Posted by: oj at October 7, 2007 7:24 AM

I'm an engineer. My kids get quite a bit of math homework every day. As much as I dislike the social studies emphasis on global warming and the like, the schools here are doing an excellent job teaching math. My kids are at least a year ahead of where I was at that age, and I'm good at math.

Posted by: Tom Hanson at October 7, 2007 7:31 AM

Which is why they are.

Posted by: oj at October 7, 2007 7:58 AM

Cite yourself: try not giving kids homework for a year and see if their test scores change. They won't.

I'm not teaching for standardized test scores.

I'm teaching for real understanding and mastery of important foundational concepts and for the skills to apply them to complex real-world problems. I don't need a year's study to know the results of lack of integrative work and/or of individual application work. I see it regularly in the lack of learning and mastery demonstrated by those in my classes who don't bother to do the work assigned.

And, by the way, a willingness to dig into the hard stuff is at least as good a predictor of success with the material I teach as is native intelligence and basic aptitude. For the advanced work, that is of course a requirement. But for undergrad work that carries students a lot less far than their public school experience promised them it would.

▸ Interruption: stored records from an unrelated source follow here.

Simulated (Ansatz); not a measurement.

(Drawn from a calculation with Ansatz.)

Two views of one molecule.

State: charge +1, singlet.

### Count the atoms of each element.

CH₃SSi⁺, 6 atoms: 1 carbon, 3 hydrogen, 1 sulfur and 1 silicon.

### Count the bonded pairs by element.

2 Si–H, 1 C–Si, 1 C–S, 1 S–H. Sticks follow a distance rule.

Posted by: molon labe at October 7, 2007 8:24 AM

Having an excited, exciting, intelligent, enthusiastic teacher is better than rote learning. The other 99% of elementary classrooms would be much better off learning a bunch of facts without any integration.

Of course, the only thing that anyone ever learns in elementary school that's of any use in life is how to show up on time and not disrupt the group.

Posted by: Ibid at October 7, 2007 9:12 AM

So your kids don't score well? You should be afraid of testing your theory.

Posted by: oj at October 7, 2007 12:12 PM

As the first commenter in this thread, I'll try to summarize the results. The consensus seems to be against high levels of homework, particularly for elementary school students such as my kids (2nd and 4th grade). There is an argument that homework is useful in college, but no strong arguments for homework before college. As usual, Orrin dispenses with the details and argues that parental influence is far more important than what the teacher does. Hard to argue with that.

Posted by: Kurt Brouwer at October 7, 2007 12:12 PM

College kids aren't doing homework, they're teaching themselves outside the classroom because they aren't there 40 hours a week.

Elementary school kids might benefit from a similar system, but the schools are there as babysitters more than educational institutions.

Posted by: oj at October 7, 2007 12:20 PM

So your kids don't score well? You should be afraid of testing your theory.

Read a bit more carefully. I said I didn't teach toward a standardized exam. It doesn't mean my students don't end up taking one.

Given that I'm teaching at the undergrad level, there aren't any No Child Left Behind tests to apply in early courses. Pretty much the only standardized test they could aim for would be the FE (Fundamentals of Engineering exam, the undergrad equivalent to the Professional Engineer licensing exam). And since our undergrads tend to do very well on the FE in their senior year, I guess they do "score well".

Read a bit more carefully before you snark, oj.

Posted by: molon labe at October 7, 2007 12:54 PM

Ah, so it's just that these personal anecdotes you rely on having nothing to do with the topic at hand? It's just the molon labe hour?

Posted by: oj at October 7, 2007 2:30 PM

College students are assigned homework in your highly selective school?

Posted by: erp [TypeKey Profile Page] at October 7, 2007 3:28 PM

I think a limited amount of homework is good so students develop good study habits, and confirm that they've learned what was taught. But there should only be about 1-2 hours a night, and that should include reading assignments. 15-30 minutes is probably what's needed for 1st graders.

For high school students in honors classes, it'll be more on some days - but the longer study days can be combined with study groups which also allow for socializing. If you are taking advanced math and science, there is no way you can master it without homework. But there needs to be flexibility at that age too to accomodate school activities and sometimes work. High schoolers need to be able to pick what days during the week they'll work on assignments.

Homework serves different purposes for different subjects and at different ages. However, if the only reason it is being assigned is to cover the teacher from complaints of not enough homework, I suspect the value of the homework would be neglible because it is not designed around learning, but office politics reasons.

Posted by: Chris Durnell at October 8, 2007 11:34 AM

Everything after "I think" is a statement of faith that is disproved by the science, and typical of why why still assign the junk to kids anyway.